The White Rose: Examination of Bias

Updates:
2018 09 16: Format corrections, added links to related article on Mildred Harnack
2019 04 28: Added links to related articles.

Compared to the other members of The White Rose, an organization of predominantly students who peacefully resisted the Nazi-regime, Sophie Scholl receives an extraordinary amount of the interest of the public. That was not always so. The extent of the interest attracted was predominantly directed at, but about equally shared by Hans Scholl, one of the two founders of The White Rose (the other one was Alexander Schmorell), and by Sophie Scholl, who joined them quite some time later, when she eventually attended university.

“The White Rose (German: die Weiße Rose) was a non-violent, intellectual resistance group in Nazi Germany led by a group of students and a professor at the University of Munich. The group conducted an anonymous leaflet and graffiti campaign which called for active opposition to the Nazi regime. Their activities started in Munich on June 27th, 1942, and ended with the arrest of the core group by the Gestapo on February 18th, 1943.[1] They, as well as other members and supporters of the group who carried on distributing the pamphlets, faced show trials by the Nazi People’s Court (Volksgerichtshof), and many of them were sentenced to death or imprisonment.” (More at Wikipedia)
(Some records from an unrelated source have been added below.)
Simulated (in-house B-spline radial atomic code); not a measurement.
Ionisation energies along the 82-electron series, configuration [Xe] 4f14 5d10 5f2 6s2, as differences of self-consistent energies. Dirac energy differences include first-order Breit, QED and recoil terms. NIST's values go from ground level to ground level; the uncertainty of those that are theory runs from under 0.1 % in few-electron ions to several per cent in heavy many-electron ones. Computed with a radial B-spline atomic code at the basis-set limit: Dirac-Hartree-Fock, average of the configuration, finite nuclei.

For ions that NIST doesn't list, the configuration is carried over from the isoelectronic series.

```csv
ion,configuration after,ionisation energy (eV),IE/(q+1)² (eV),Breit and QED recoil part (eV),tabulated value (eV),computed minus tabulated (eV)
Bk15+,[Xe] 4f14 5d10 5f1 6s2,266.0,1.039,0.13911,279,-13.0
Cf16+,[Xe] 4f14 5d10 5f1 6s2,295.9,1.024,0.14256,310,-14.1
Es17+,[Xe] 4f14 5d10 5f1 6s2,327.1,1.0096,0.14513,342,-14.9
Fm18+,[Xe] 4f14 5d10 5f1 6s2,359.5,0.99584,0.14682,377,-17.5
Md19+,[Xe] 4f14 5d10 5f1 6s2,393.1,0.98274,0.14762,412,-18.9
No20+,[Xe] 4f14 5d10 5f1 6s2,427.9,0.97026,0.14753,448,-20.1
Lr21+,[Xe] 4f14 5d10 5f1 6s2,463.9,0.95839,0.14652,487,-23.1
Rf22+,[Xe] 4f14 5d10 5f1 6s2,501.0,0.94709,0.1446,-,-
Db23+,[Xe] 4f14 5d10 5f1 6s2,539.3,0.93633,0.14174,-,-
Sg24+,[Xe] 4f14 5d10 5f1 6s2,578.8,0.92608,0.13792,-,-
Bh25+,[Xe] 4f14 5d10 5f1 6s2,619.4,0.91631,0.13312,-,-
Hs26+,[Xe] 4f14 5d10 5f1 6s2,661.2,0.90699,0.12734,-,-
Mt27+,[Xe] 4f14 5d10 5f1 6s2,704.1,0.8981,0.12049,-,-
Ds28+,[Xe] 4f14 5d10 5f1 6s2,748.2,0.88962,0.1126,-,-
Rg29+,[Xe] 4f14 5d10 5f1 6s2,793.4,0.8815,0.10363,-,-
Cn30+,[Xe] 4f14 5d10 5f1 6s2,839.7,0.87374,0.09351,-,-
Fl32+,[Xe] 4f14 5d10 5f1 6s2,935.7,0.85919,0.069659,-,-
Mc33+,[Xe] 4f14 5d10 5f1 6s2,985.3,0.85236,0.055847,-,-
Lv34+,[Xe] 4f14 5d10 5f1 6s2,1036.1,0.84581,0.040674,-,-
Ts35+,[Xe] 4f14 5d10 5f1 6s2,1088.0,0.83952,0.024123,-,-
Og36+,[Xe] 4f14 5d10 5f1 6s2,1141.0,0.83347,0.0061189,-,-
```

February 22, 1943, 9 am… Three students from the University of Munich are brought to trial for treason. The trial lasts until 1 pm and by 5 o’clock all are dead. What have these three young people done to cause the top justice of Hitler’s People’s Court to personally oversee the trial? Why are their voices silenced? And how many more innocent people will have to die before they are heard?
More at this link

In all, eight members of The White Rose were executed,  three of them on February 22, 1943.

Members of The White Rose

     
  Roles Birth Death Sentence
Hans Scholl Founder Core member 1918 09 22 1943 02 22 Execution
Alexander Schmorell  Founder Core member 1917 09 16 1943 07 13 Execution
Jürgen Wittenstein   Core member 1919 04 26 2015 06 14  
Christoph Probst   Core member 1919 11 06 1943 02 22 Execution
Willi Graf   Core member 1918 01 02 1943 10 12 Execution
Sophie Scholl   Core member 1921 05 09 1943 02 22 Execution
Kurt Huber   Core member 1893 10 24 1943 07 13 Execution
Traute Lafrenz   Member 1919 05 03 ? Incarceration
1 year
Hans Conrad Leipelt   Member 1921 07 18 1945 01 29 Execution
Marie-Luise Jahn   Member 1918 05 28 2010 06 22 Incarceration
12 years
Hans Hirzel   Member 1924 10 30 2006 06 03 Incarceration
5 years
Susanne Hirzel   Member 1921 08 07 2012 12 04 Incarceration
6 months
Heinz Brenner   Member 1924 (est.) ?  
Franz J. Müller   Member 1924 09 08 2015 03 31 Incarceration
5 years
Eugen Grimminger   Member 1892 07 29 1986 04 10 Incarceration
10 years
Lilo Ramdohr   Member 1913 10 11 2013 05 11  
Falk Harnack   Member 1913 03 02 1991 09 01 Acquitted
(Note)
Harald Dohrn   Member 1885 04 17 1945 04 29 Execution
Manfred Eickemeyer   Member ? ?  
Wilhelm Geyer   Member 1900 06 24 1968 10 05  
Josef Söhngen   Member 1894 08 17 1970 03 12 Incarceration
6 months
Wilhelm Bollinger   Supporter 1919 06 10 1975 01 07 Incarceration
3 months
Heinrich Bollinger   Supporter 1916 04 23 1990 Incarceration
7 years
Rudolf Alt   Supporter ? ?  
Helmut Bauer   Supporter ? ?  
August Sahm   Supporter ? ?  
Hellmut Hartert   Supporter ? ?  
Michael Brink   Supporter 1914 01 17 1947 08 09 Concentration camps
1 year
Lilo Dreyfeldt   Supporter ? ?  
Werner Bergengruen Supporter 1892 09 16 1964 09 04  
Josef Furtmeier   Supporter 1887 09 03 1969 08 28 Remand
about 3 weeks
Günter Ammon   Member 1918 05 09 1995 09 03  
Fred Thieler   Supporter 1916 03 17 1999 06 06  
Various others          

Note: The White Rose was not the only resistance organization in Germany whose members were persecuted and even executed during Hitler’s regime.  See, for instance, the story of Mildred Harnack.  She and collaborators of the group Red Orchestra were also executed but never acquired the extent of notoriety that was given in print to Hans and Sophie Scholl.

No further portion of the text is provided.